Vietnam continues to jail people based on their religious beliefs and practice. In some areas, churches have been closed and some destroyed. There have been credible reports that Hmong Protestants in several northwestern villages and various ethnic minority Protestants in the Central Highlands have been pressured to renounce their faith. There have also been allegations that a few Protestants in those areas were beaten and killed.
The Unified Buddhist Church of Vietnam has operated under restrictions for some twenty years. Several of its senior monks are currently in detention, following an attempt last September to organize a new leadership. Patriarch Thich Huyen Quang and his deputy, Thich Quang Do, both Nobel Prize nominees, are once again being held in solitary confinement.

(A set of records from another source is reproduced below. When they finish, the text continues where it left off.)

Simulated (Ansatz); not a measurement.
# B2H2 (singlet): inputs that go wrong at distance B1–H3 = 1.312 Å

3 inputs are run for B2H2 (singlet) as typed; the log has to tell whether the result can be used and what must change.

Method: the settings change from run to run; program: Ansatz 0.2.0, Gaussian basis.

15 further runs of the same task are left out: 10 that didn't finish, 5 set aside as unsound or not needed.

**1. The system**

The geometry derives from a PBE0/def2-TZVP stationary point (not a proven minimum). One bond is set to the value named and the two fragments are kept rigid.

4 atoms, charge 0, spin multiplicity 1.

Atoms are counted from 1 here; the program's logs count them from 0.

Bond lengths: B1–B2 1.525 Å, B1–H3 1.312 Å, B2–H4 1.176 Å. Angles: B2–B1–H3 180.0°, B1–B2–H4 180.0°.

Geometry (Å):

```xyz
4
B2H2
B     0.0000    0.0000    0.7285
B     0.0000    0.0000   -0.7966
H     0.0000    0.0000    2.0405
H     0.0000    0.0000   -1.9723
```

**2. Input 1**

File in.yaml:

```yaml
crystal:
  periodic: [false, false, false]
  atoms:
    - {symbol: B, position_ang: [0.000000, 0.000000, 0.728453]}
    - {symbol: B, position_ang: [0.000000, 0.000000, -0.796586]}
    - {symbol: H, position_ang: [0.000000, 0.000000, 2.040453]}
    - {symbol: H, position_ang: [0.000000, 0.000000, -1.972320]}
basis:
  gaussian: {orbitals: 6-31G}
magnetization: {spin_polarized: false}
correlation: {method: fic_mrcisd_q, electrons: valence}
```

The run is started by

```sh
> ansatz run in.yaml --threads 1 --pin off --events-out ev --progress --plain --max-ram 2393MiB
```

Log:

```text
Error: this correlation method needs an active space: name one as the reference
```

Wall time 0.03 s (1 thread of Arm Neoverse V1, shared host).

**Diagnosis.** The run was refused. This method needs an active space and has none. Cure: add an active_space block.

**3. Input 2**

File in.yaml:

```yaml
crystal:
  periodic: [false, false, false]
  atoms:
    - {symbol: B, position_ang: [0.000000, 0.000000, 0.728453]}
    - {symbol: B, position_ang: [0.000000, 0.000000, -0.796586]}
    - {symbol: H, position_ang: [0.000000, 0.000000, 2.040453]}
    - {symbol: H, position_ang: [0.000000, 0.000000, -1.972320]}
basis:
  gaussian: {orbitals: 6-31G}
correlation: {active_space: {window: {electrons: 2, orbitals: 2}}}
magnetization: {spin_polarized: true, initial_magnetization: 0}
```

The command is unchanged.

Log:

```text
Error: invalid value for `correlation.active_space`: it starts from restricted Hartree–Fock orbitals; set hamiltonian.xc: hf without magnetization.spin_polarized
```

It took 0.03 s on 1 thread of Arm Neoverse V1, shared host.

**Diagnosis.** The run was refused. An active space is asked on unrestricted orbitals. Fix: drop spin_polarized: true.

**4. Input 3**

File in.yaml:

Vietnamese Roman Catholic priest, Father Thadeus Ngyuen Van Ly, a leading advocate of religious freedom and democracy, was sentenced to fifteen years in prison and five years of house arrest for submitting testimony to the U.S. Commission on International Religious Freedom. His sentence was recently reduced by five years. No one should be imprisoned solely for the peaceful expression of his views.
President George W. Bush says that American foreign policy should “stand firm for the non-negotiable demands of human dignity -- the rule of law, freedom of worship, free speech. . .religious and ethnic tolerance. . .and equal justice”:
“Successful societies guarantee religious liberty.”
Freedom of speech, freedom of the press, and freedom of religion are at the heart of international standards of human rights -- standards the government of Vietnam has said it would respect.